In my case the usual brake on twitching, a career, family and mortgage, was compounded by my long standing reluctance to drive (now cured). This meant that, to save frustration, I rarely worried about distant out-of-county rarities … unless they stayed long enough to sap my resolve. Hence the appearance of a relatively long staying Naumann’s Thrush in Chingford got me poring over train timetables, but fortunately a normally non-twitching friend decided to go for it with surprisingly little encouragement ….. largely because the bird had turned up near an old friend he wanted to see.
We got there fairly early, but had to wait an hour or two before the bird appeared at c9:30. It then appeared intermittently feeding in ivy covered trees in back gardens which backed onto some dense woodland before flying off at c11:00. It was only after it flew off that we were joined by a birder who’d been there when I arrived. He’d opted to rove around searching for it and by a cruel twist of fate walked past the small crowd only when it was not in view and, typically, most birders were gossiping and not in a “we’re-watching-a-lifer” mode. Hence he hadn’t realised the bird had been relocated. He was gutted. Taking pity, I helped him search the oak wood behind the gardens for it and, miraculously, found it within minutes sitting high in an oak in a dense tangle of branches. It took some very tense few minutes before I managed to get him onto the bird, but the stress was well worth it – few things in birding equal showing a fellow enthusiast a lifer.

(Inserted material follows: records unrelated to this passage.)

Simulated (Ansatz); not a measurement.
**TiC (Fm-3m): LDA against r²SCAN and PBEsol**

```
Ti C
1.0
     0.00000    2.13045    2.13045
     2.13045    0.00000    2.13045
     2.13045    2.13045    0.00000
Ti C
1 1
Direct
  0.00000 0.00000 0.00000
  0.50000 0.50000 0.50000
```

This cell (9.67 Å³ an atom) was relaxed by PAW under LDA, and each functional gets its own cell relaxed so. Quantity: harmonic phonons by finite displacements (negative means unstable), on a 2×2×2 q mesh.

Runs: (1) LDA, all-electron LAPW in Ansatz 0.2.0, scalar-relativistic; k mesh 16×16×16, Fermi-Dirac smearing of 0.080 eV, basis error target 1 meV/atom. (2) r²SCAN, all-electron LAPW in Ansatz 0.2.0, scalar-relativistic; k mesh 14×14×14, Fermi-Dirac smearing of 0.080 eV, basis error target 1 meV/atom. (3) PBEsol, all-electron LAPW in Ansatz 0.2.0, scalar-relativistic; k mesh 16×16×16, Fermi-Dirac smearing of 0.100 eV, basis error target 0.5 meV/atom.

Another abiding memory of seeing this bird concerns probably my worst ever ornithological pun (and that’s saying something). I had an earnest conversation with some guys about the taxonomic status of the bird and whether it was a race of Dusky (as most authorities then suggested). Poker faced I told them that new research proved it to be an isolated Asiatic race of Island Thrush. My ‘proof’ was the well known poetic line “Naumann’s is an Island entire of itself” . I still don’t understand why I wasn’t lynched on the spot! Reflecting on it decades later, I realise that, by helping another birder, I was following John Donne’s precepts so perhaps, at least, he wasn’t spinning too fast in his grave.